Tag Archives: Strange

S/Ldr Louis Strange, DSO, MC, DFC*

Friday, 28 June 1940

North Weald

Squadron Leader E.V. Knowles flies his last operational patrol as CO of No. 56 Squadron, this one over Manston. To his contemporaries he is ‘Teddy’ Knowles, but his young pilots like Geoffrey Page have nicknamed him ‘Führer’.  Knowles has commanded 56 Squadron since September 1939, and is due to be posted.

Ringway

P/O Louis Strange flies to Hendon to visit the Air Ministry, to find out what he is supposed to be doing at Ringway. F/Lt O’Neill has already had a go, and returned to Ringway with no answer.

Monday, 24 June 1940

France

France and Italy sign an armistice. Italy’s crumb from the table of Nazi conquest is the old province of Savoy.

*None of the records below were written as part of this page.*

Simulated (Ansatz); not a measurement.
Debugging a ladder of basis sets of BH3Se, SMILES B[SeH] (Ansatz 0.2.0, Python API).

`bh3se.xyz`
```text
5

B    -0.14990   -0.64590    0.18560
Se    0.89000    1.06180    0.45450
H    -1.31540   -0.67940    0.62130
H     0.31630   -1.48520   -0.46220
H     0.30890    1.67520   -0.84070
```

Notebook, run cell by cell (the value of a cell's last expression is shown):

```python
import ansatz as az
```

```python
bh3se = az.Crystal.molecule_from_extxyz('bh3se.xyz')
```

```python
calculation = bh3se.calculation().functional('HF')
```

Four small scale raids are mounted against coastal targets between Boulogne and Berck-sur-Mer, with one at Plage du Merlimont, four miles south of Le Touquet.

RAF Ringway

Louis Strange arrives at Ringway. He doesn’t knows why he’s been sent there, and no-one there, not even the Station Commander, can tell him.

Sunday, 23 June 1940

No. 24 Squadron, Hendon

Following the final evacuation from France, No. 24 (Communications) Squadron is reduced to providing internal UK flights for VIPs. Fewer aircrew are needed. Pilot Officer Louis Strange is posted to Ringway.

Tuesday, 21 May 1940

No. 24 Squadron

Pilot Officer Louis Strange, DSO, MC, DFC, an air movements officer with No 24 Squadron, coaxes three unserviceable Hurricanes into flyable condition at Merville airfield. Faced with the imminent arrival of German ground-forces, he finds two pilots who have been shot down, allocates them a Hurricane each, and tells them to make for England. With the Germans not far away, he takes off in the third Hurricane and flies it home, unarmed, pursued by German fighters which he shakes off. He has never flown a Hurricane before. For this he is awarded a second DFC. The first had been earned in 1918.

For more information about Louis Strange, visit his Wikipedia page.

Pilot Officer Ron Hockey flies four unnamed passengers from Hendon to Le Bourget. It is a routine flight until his D.H.95 De Havilland Flamingo is attacked by Ju87 Stukas bombing a target somewhere near Hockey’s route. He logs it as his first operational sortie. He returns to Hendon the same day with 8 passengers plus his crew of four, but doesn’t list the second flight as a separate operation. Up to this point Keast’s and Hockey’s cross-Channel flights have been non-operational.

This particular Flamingo (G-AFUF) had been delivered to Guernsey Airways in May 1939 for its service to Southampton. On the outbreak of war it was impounded and sent to No. 24 Squadron. Flights to the Channel Islands, operated since November 1939 by the umbrella organisation National Air Communications, ceased on 13 June 1940.

Monday, 20 May 1940

France

German forces reach the English Channel. The BEF and the cream of the French Army are trapped in north-eastern France and Belgium, unable to join the rest of the French Army further west and south.

24 Squadron

F/Lt Frank Keast flies a D.H.89 Dragon Rapide to the fighter airfield at Merville and returns to Hendon. Though Keast’s logbook does not mention his passengers, or the purpose of the flight, he was probably dropping off P/O Louis Strange, who was to act as an Air Movements Officer to organise the safe evacuation of RAF men and machines back to the UK.

51 Squadron

Flying Officer Albert John Oettle flies as Second Pilot in Whitley V No. 4972, on a 51 Squadron raid to attack German forces at Ribemont. Jack Oettle had joined the RAF in 1937 and this was his eighth operation. His first had been flown from Rheims, dropping leaflets over Germany two nights after war had been declared. More recently, on the night of 3 May, Oettle has had to bale out over England from a 51 Squadron Whitley when it ran low on fuel after a raid on Norway.